The award-winning We Need to Talk About Kevin, based on the book of the same name by Lionel Shriver, is Lynne Ramsay’s latest directorial offering.
Two days before Kevin’s 16th birthday he commits a horrific, inconceivable act that mars the lives of many. The film alternates between two main timelines, interjected by a third comprising of short unexpected fragments in which we see the crime he committed.
The audience see the present day in which Kevin’s mother Eva, played by Tilda Swinton, attempts to cope with the crime in question. She is abused in the street and her home vandalized with red paint. This subtle imagery representing the blood Kevin spilled becomes a leitmotif, seen throughout the film.
Eye-catching Swinton is superb, conveying the sense that she cannot blend into her community, therefore never escaping her past.
We witness Kevin’s life from conception to the present day. Eva is an adventurous travel writer who falls pregnant; a child she hadn’t planned for and we presume didn’t want.
From the first years of his life onwards he appears not only to hate his mother but actively tries to hurt her in any way possible, to often sickening effect. Kevin is ‘pure evil’ – a concept that is hard to process.
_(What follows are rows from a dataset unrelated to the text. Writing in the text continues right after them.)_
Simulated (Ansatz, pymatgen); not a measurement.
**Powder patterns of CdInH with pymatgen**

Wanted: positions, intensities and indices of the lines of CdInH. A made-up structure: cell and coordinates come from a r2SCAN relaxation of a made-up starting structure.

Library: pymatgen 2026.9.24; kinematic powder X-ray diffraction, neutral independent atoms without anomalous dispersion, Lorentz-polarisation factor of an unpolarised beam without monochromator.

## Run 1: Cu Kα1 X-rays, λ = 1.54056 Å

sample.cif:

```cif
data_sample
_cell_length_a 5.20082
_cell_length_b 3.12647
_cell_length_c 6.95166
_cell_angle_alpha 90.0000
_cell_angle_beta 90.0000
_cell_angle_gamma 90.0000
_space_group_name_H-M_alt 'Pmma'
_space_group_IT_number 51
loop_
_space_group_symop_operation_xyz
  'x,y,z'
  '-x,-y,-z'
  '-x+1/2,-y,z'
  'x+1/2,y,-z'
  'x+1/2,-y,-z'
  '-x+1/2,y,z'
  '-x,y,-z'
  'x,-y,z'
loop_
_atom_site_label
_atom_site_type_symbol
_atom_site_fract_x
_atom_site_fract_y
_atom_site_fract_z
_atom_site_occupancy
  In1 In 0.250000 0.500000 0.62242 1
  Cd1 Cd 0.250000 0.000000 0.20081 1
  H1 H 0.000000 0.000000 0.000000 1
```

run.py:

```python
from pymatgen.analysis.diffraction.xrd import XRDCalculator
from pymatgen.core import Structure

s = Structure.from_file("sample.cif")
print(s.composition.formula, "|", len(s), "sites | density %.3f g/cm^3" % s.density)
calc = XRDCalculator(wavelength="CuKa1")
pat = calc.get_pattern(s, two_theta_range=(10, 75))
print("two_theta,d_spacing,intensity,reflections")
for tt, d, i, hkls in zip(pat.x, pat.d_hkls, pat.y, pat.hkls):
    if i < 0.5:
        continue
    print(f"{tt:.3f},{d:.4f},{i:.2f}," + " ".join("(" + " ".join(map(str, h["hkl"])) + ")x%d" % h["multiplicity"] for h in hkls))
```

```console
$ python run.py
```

Can a child be born evil? Or did his mother’s inability to bond with her child turn him into the monster he is today? Ezra Miller’s Kevin is chilling and captivating and John C. Reilly puts in an equally astounding performance as his father.
Why was Kevin so evil? This is the question members of the audience might ask themselves upon leaving the cinema. It is not answered in the movie but instead Ramsay wants us to think about parenting and society in a way we haven’t before. You will definitely need to talk about Kevin.